On the other hand, in honor of World Car Free Day, the Washington Examiner has an editorial about how cars promote freedom and mobility, "Automobiles gave Americans mobility, prosperity and greater freedom."

-- How to Live Well Without Owning a Car by Chris Balish.

I'm not going to say that isn't true, but it can come at a much greater cost to society, because in this case individual freedom as a result of the car usually is associated with great costs for the group, be it the impacts of automobility on land use, the environment, general health, personal health, especially obesity, etc.
Image caption: The Baltimore and Washington areas are the two smoggiest cities on the East Coast, according to a report released Wednesday. Stefan Zaklin/Getty Images.

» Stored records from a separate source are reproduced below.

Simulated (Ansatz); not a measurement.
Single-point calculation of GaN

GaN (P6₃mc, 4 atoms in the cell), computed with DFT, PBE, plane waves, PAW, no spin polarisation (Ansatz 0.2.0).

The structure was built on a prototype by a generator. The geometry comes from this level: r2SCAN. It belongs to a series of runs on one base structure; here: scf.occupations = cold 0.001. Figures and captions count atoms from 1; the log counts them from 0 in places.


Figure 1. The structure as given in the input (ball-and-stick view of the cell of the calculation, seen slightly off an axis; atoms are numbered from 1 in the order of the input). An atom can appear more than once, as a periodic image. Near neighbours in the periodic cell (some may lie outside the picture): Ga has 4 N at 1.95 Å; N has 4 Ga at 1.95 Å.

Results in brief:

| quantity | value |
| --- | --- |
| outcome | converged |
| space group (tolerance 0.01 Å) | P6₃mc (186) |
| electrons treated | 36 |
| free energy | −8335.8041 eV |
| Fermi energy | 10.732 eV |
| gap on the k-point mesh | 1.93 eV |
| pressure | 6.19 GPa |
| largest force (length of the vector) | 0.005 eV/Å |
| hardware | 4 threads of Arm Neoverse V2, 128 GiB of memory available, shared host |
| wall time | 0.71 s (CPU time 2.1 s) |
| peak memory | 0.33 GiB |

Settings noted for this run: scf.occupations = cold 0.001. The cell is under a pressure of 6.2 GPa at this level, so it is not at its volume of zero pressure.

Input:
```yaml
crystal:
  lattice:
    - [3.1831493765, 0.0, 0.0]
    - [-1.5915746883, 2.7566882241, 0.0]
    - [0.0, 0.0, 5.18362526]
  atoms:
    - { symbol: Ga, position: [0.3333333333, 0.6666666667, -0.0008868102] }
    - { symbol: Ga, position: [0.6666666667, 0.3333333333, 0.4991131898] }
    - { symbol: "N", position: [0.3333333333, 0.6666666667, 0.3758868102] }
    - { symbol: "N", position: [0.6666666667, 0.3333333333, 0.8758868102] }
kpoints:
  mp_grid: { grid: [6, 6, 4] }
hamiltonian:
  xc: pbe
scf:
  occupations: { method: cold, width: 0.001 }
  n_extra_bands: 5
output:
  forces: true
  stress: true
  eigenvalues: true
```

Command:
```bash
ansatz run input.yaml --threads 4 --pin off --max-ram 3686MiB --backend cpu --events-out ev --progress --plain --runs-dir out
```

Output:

Of course, one reason that the Examiner probably has a hard time balancing the benefits to the individual at the cost of the group is that the newspaper's owner made his original fortune on oil production...

So it's interesting that two other articles in the same paper discuss problems that result from rampant automobility, "Baltimore, D.C. among nation's smoggiest cities" and the editorial "Transit-oriented paradox in Tysons Corner," which doesn't address directly the fact that it will be expensive to retrofit Tysons Corner for walkability, because the type of road-based automobile-focused development pattern that typified the area "forgot" to accommodate other modes, such as by not providing sidewalks and through routes for pedestrians.

Plus, today's Washington Post has an article about the amount of out-of-county travel in the Washington region, mostly by car, to get to work, Census: More Maryland and Virginia drivers commute to another county than other people in the U.S.

And even though there are serious flaws with the methodology, which is focused on studying freeway congestion mostly, not intra-city mobility (see Driven Apart: Why sprawl, not insufficient roads, is the real cause of traffic congestion from CEO for Cities), the DC area ranks #2 in the nation for traffic congestion, according to the annual report on Urban Mobility by the Texas Transportation Institute.

How much mobility and prosperity do you really have when you spend so much time sitting in traffic?

At least on transit you can read, and if you are walking or biking to get to and from place to place, you get exercise too.